1962418 - Add JetStream3 to our PGO training set

Assignee

Description

•

11 months ago

I was looking at our PGO training set [1] and noticed that there is not any wasm content in it. Unless I'm missing it somewhere, it'd be really nice to add some.

Probably the best way to get this content would be to run the latest version of JetStream3, which is one of the better wasm benchmarks. We got some support for JetStream3 in bug 1943365, but it looks like the actual code is not in-tree, so I'm not sure how easy it is to get running with the PGO setup.

[1] https://searchfox.org/mozilla-central/rev/04a2c5317c0af560ed1689304498416c9c6c485a/build/pgo/index.html#8

Ryan Hunt [:rhunt]

Assignee

Updated

•

11 months ago

Updated

•

11 months ago

Updated

•

11 months ago

Priority: -- → P3

Greg Mierzwinski [:sparky]

Comment 1

•

11 months ago

We would need to add it in-tree like we did for sp3 (https://phabricator.services.mozilla.com/D194040). The benchmark perf tests should also be changed to use the in-tree version instead.
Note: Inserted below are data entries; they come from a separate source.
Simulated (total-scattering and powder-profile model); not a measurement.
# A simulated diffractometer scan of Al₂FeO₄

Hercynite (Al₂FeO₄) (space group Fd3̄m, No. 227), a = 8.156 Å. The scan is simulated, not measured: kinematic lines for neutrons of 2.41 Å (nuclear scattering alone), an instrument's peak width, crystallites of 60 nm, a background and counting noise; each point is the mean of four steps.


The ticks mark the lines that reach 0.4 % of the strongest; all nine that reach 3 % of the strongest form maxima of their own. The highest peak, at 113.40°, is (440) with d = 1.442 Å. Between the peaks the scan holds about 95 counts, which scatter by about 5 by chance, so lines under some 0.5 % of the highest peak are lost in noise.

Isn't js3 still in active development though? It seems like it would be better to wait for it to stabilize, but perf engineers may be able to answer that.

Iain Ireland [:iain]

Comment 2

•

11 months ago

Jetstream 3 is still in development, but it's already arguably the best wasm benchmark available, so it might be worth adding early. My understanding, validated on matrix, is that once we've got a vendored copy, mach vendor makes it easy for us to pull in changes from upstream.

Another benefit is that it would make it very clear which version of JS3 we're running in CI, which is good because there's been some confusion about that (see eg bug 1954124).

At the very least, it would be interesting to see how much our JS3 score on the wasm subtests is improved by adding JS3 to the PGO training set. (But it's an unrealistic best-case scenario for adding wasm to PGO training, because we'd be testing directly on the training data, so it's probably an upper bound for wasm perf improvements.)

Ryan Hunt [:rhunt]

Assignee

Updated

•

10 months ago

Blocks: wasm-jetstream3

Kash Shampur [:kshampur] ⌚EST

Updated

•

9 months ago

Comment 3

•

9 months ago

Attached file Bug 1962418 - Vendor JetStream3 benchmark into the tree. r?kshampur (obsolete) — Details

Phabricator Automation

Updated

•

9 months ago

Assignee: nobody → rhunt

Status: NEW → ASSIGNED

Kash Shampur [:kshampur] ⌚EST

Updated

•

9 months ago

Duplicate of this bug: 1973303

Phabricator Automation

Updated

•

9 months ago

Attachment #9498497 - Attachment description: WIP: Bug 1962418 - WIP: Vendor and use JS3 in pgo builds. → Bug 1962418 - Vendor JetStream3 benchmark into the tree. r?kshampur

Ryan Hunt [:rhunt]

Assignee

Comment 5

•

9 months ago

Attached file Bug 1962418 - Add JetStream3 to our PGO data set. r?#firefox-build-system-reviewers — Details

This mostly follows the example set by Speedometer3's integration into
our PGO system. I did verify that it needs to run in a dedicated
web server, like how Speedometer does, or else it hangs.

Ryan Hunt [:rhunt]

Assignee

Updated

•

9 months ago

Depends on: 1976925

Ryan Hunt [:rhunt]

Assignee

Comment 6

•

9 months ago

From investigating bug 1976925, I've realized that the JetStream3 folder is pretty large at 167.5 MiB. I tried to see if there was anything we can exclude from it, but it looks like it's all just actually in the benchmark files themselves.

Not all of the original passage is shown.